Supreme Court to hear appeal in case brought by fathers seeking Irish passport for their son

The boy has UK citizenship, and it is his fathers’ wish that he get an Irish passport.

THE SUPREME COURT is to hear an appeal against a High Court ruling directing the Minister for Foreign Affairs to make a decision on a passport application for a boy whose male parents were told a parent is “understood to mean either the mother or father of the child or a male adopter”.

In a written determination the Supreme Court said that the Minister’s application for a direct or leap-frog’ appeal to the country’s highest court should be granted as the case raises important issues of general public importance.

The court, comprised of Ms Justice Elizabeth Dunne, Mr Justice Seamus Woulfe and Mr Justice Gerard Hogan noted that “the question of entitlement to citizenship by descent in the context of surrogacy has not previously been considered by this Court.”

In his judgement last year Mr Justice Max Barrett found that the boy is an Irish citizen under our citizenship law following a challenge over a refusal to issue a passport for him by his parents, referred to as Mr A and Mr B.

The couple are married and living in England with their son, who was born in the UK under its lawful surrogacy arrangements.

When he was born, the boy’s UK birth certificate was issued which recorded the name of his birth mother and Mr B as the father.

Mr B then applied to the England Family Court for a Parental Order under the UK’s Human Fertilisation and Embryology Act 2008, the effect of which they say was to reassign parentage of the child from Mr B and the birth mother to Mr B and Mr A.

Mr A has Irish and UK citizenship while his husband is a UK citizen, which meant Mr A was entitled to apply for a passport for his child.

The boy has UK citizenship, and it is his fathers’ wish that he get an Irish passport.

They applied to the Department of Foreign Affairs and were told in April 2017 that several similar applications had been made and that advice was awaited from the Attorney General.

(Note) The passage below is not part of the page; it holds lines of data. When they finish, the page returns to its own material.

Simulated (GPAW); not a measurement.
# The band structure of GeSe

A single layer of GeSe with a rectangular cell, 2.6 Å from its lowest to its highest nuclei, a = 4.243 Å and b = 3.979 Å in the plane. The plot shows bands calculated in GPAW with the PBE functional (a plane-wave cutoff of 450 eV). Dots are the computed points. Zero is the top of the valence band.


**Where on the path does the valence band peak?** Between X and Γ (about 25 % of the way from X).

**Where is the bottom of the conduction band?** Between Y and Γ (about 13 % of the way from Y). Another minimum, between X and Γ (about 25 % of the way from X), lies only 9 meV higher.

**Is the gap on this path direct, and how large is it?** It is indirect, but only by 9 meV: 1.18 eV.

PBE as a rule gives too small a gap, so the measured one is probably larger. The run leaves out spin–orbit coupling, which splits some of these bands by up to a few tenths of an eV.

The following July, the Passport Officer wrote to them indicating the Department intended to refuse the application for a passport on the basis that, for the purposes of the Irish Nationality and Citizenship Act 1956, “a parent was understood to mean either the mother or father of the child or a male adopter”.

The parents made further submissions on the application the office, but ultimately no decision was taken.

This resulted in them bringing High Court proceedings where they sought an order directing the minister to make a​decision and issue the boy a passport.

The minister opposed the application. Justice Barrett granted an order directing the minister to decide.

He found that because the men were regarded as a matter of UK law to be the parents, following their application to the Family Court there, it followed that Mr A, who has Irish citizenship, is now recognized as the other parent for the purposes of Section 7(1) of the Irish Nationality and Citizenship Act 1956, which means the boy has been an Irish citizen since birth.

The judge directed that a decision on the passport application be made but said it did not seem necessary for the court to direct that the minister issue the boy a passport.

That is because if the minister does not appeal the decision, a passport will be issued and if an appeal is lodged, then a stay on the court’s decision would need to be granted.

The Minister asked the Supreme Court to hear a direct appeal against the lower court’s decision.

The Minister’s application was not opposed.

The Minister in seeking to have issues arising out of the High Court’s decision determined that the interests of justice are best served by having the meaning of citizenship by descent, as set out in the 1956 Act determined by this Court so that certainty can be established in relation to its meaning for the purpose of the operation of the 1956 Act and the Passport Act 2008.

The exceptional circumstance in this case, it argued was that it was imperative for the Minister in determining passport applications to know the correct legal meaning of the relevant parts of the 1956 Act.

The Minister had also sought a priority hearing of the appeal.

The Supreme Court agreed that the issues concerning the 1956 Act and issues concerning the European Convention of Human Rights raised in the case met the legal threshold to allow it​ to hear the leap-frog appeal.